The people rounding on a feisty, out-of-control athlete are missing the true beauty of sport, writes Jack Marx.

There are many sledging Nick Kyrgios today, to the point where you’d swear he had a monstrously large family – fathers, mothers, brothers and sisters – all personally embarrassed by the young man’s behaviour. He’s letting the family down, they say, and he ought to pull up his socks. I won’t quote any of them, because they’re mostly tweets, and when a journalist quotes from the twitterverse you are looking at the words of a docile failure.

Nick Kyrgios doesn’t play tennis for you and me. He plays tennis, and we’re invited to watch. It’s our privilege, not our right. He’s on a mission of his own, just as you are on yours, whether it’s human resources or stamping the face into Golliwog biscuits (or whatever they’re called these days). If Nick Kyrgios, or anyone else, demanded to come and watch you work for a day, you’d probably feel a little put out, claustrophobic and invaded. If he criticised your work, you’d probably want to kick him in the beanbag.

But Australians suffer a peculiar delusion when it comes to their sports stars. They think they’re wedded to them, that the sports star represents them, and that their behaviour is a pristine reflection of the health of the nation, like a wife getting drunk at the Christmas party and spewing all over the guests is a reflection on the state of the marriage.
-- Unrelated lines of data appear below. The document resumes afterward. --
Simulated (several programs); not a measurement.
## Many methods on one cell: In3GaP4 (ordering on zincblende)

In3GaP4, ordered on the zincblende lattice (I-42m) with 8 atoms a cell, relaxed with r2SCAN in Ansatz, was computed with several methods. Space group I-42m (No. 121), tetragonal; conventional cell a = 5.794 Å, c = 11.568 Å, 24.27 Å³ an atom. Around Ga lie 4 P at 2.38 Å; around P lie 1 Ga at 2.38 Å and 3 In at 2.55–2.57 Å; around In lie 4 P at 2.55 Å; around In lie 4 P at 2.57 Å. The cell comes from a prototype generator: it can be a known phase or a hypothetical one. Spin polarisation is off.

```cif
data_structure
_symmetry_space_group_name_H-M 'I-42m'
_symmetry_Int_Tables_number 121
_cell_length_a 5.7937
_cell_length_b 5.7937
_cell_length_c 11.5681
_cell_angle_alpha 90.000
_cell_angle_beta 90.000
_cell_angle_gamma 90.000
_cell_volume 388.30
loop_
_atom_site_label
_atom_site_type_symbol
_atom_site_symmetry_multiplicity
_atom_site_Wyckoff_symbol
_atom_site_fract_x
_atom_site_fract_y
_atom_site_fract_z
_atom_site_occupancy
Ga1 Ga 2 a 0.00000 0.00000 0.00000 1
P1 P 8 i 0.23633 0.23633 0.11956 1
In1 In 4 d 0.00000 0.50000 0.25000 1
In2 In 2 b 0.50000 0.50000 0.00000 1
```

All this tosh about “doing us proud” and “letting Australia down” is crap. Professional sport is a very personal trajectory. Anyone who reaches that level of competition has had to sacrifice their life, to an extent, in the name of disciplining mind and muscle. Those who think Nick Kyrgios – or any other sports professional – is doing it for the country would find out pretty smartly the folly of that thinking if a national referendum demanded he retire. His response would be more entertaining than any tantrum we’ve seen yet, guaranteed.

I’m old enough to remember John McEnroe and the furore over his antics back in the day. They said the same about him – that he should be corralled into line, be banned from the game. His tantrums were legendary, and were bringing the game into disrepute, so they said. A few decades later and where are his opponents? Jimmy Conners? Bjorn Borg? Ask any kid what Vitas Gerulaitis is and they’d probably guess it’s an STD. It’s McEnroe who’s the elder statesman of tennis, because, far from bringing the game into disrepute, he revealed the tennis court as a popular theatre, where a desperate man might go mad on the edge. He probably did more for tennis than any other player in the game’s history.

What’s strange to me is that so many people don’t seem to get that this is what the beauty of sport is all about. It’s not just about point for point, win or loss, the score on the board – that stuff’s for accountants. Hidden in the data, but there for all to see, is the intensely human drama of men and women overcoming a crisis, wrestling with the shame of failure, the misery of losing, the torment of defeat on live TV. When that moment comes to visit an athlete, sport becomes something higher than numbers.

In 1999 I interviewed George Foreman (doorstopped him at Melbourne airport), the boxer humiliated by Muhammad Ali at the “Rumble in the Jungle” in Kinshasa, Zaire in 1974 – the dope of the “rope-a-dope”. He told me that, for a year after that fight, he was sunk into the most hideous depression. He didn’t put on a boxing glove, couldn’t even bring himself to step out into the light.

“I couldn’t go shopping with my wife,” he said, “without thinking, ‘Everyone’s looking at me, the loser’.”

But the years went by, the bills piled up, the kids got hungry, and George Foreman realised the only thing he could do to make money was fight. So he did – he got up off the canvas, in every way, and fought his way back, eventually regaining the World Heavyweight Title at the age of 45. What a story. But it’s a story you would’ve missed if you’d closed the book on George Foreman in ’74. You needed patience to love it.

Nick Kyrgios, likewise. It’s a story that might end here – it’s not scripted, but occurring in real time, so anything can happen – but it might go on for a while and harbour a whip in its tail that you won’t want to miss. It could be a story of talent squandered or wisdom rising out of youthful arrogance. We can’t influence it, because we don’t own it. It’s Nick’s fight. And it’s one hell of a fight.

The wonderful thing is we’re invited to watch.

 

1 Comment

  1. Tom Daly

    A pretty broad sword your wielding . If Nick Kyrgios is part of the beauty of sport , it definitely requires a face lift, All of us have worked , yet very few of us, have people paying to see us do so. He is being paid to go about his work with an audience , he has put himself on show and as such . he must accept not all will like him. He has chosen to perform, in a manner most don’t like so must cop the criticism and his bad behaviour is paying off for him, as it is expected by the baying for blood spectators and he is a drawcard because of this, but how many would be willing to sacrifice their conscience for such a price. He does play for himself, but he also represents Australia in many matches, I have a feeling this will all end.